Viewed over a three-year time frame, both BP (LSE: BP) and Shell (LSE: SHEL) have registered some of the best performances in the FTSE 100. Their share prices are up 239% and 304%, respectively. Despite this, they still trade at lowly price-to-earnings multiples compared to their US peers.
A key question I therefore keep asking myself is, what will it take for these two oil majors to close the gap? Or, is this as good as it gets?
2023 – a mixed year
A slowdown in oil prices, together with a glut of natural gas, meant that in 2023 neither company repeated the success of 2021 and 2022. However, Shell did manage to eke out a share price gain of 9%, while BP’s fell 4%.
This difference in performance can be explained by the fact that BP has a larger renewables business, and it was forced to take a significant impairment charge on its offshore wind portfolio.
Still, early in 2023 BP did pivot, scaling back its pledges to cut oil and gas production by 2030. I think this speaks volumes about where it believes the market is heading over the coming years.
Great rotation
In 2022, investors began rotating out of overvalued, long-duration financial assets, such as mega-cap tech stocks, and into hard assets. Although this has reversed in 2023, I view this as a temporary blip. In other words, I don’t see 2022 as a one-off.
One key reason why I believe this will be the case, is that I expect inflation to begin re-accelerating in the coming years.
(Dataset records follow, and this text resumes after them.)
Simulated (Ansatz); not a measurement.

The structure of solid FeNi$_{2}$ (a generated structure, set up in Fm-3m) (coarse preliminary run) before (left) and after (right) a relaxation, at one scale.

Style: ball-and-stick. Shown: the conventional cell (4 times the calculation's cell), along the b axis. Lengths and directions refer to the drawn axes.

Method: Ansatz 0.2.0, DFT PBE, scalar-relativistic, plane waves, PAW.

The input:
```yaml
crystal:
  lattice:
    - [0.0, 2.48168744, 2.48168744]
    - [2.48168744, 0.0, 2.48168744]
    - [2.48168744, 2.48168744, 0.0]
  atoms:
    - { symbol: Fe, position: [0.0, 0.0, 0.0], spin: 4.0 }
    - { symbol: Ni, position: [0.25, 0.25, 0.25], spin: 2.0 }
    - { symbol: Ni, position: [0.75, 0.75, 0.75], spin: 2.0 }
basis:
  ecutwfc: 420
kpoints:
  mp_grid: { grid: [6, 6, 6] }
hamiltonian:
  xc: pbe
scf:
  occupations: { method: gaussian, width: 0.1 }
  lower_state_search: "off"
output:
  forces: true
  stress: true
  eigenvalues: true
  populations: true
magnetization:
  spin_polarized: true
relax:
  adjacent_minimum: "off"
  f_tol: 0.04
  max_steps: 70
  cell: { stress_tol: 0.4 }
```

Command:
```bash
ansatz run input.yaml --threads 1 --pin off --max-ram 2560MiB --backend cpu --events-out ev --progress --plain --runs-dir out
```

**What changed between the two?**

The alarming growth in public debt, particularly in the US, is one primary reason. It’s estimated that its debt will double over the next 12 years to an eye-watering $67trn.
But that’s not my only reason. I think increasing geopolitical tensions will force Western governments to begin allocating a greater proportion of their GDP to defence spending.
On top of that, the cost-of-living crisis has led to a wave of strikes across the world. As unions begin flexing their muscles, a repeat of the wage-price spiral of the 1970s is a distinct possibility.
In such an environment, I want to be owning tangible assets. This is because during inflationary periods, they hold their value much better than paper money.
If capital does come pouring into the space, then where is it likely to primarily go? Among cheap, established, FTSE 100 companies like BP and Shell.
Capital conservatism
I could be wrong about inflationary trends. But, today, there is one undisputed fact. Capital expenditure across the industry remains historically low.
The mantra today is dividends and share buybacks. There is no appetite for exploration and risk taking.
One reason I ascribe to this is ESG mandates. There’s simply no reason for companies to invest large amounts of capital into multi-year long projects without an expectation of a decent return. After all, they don’t want to be left with stranded assets, as the transition toward renewables accelerates.
The elephant in the room, though, is just how long will it take for this transition to occur. My opinion is that it will take longer than many commentators would have us believe.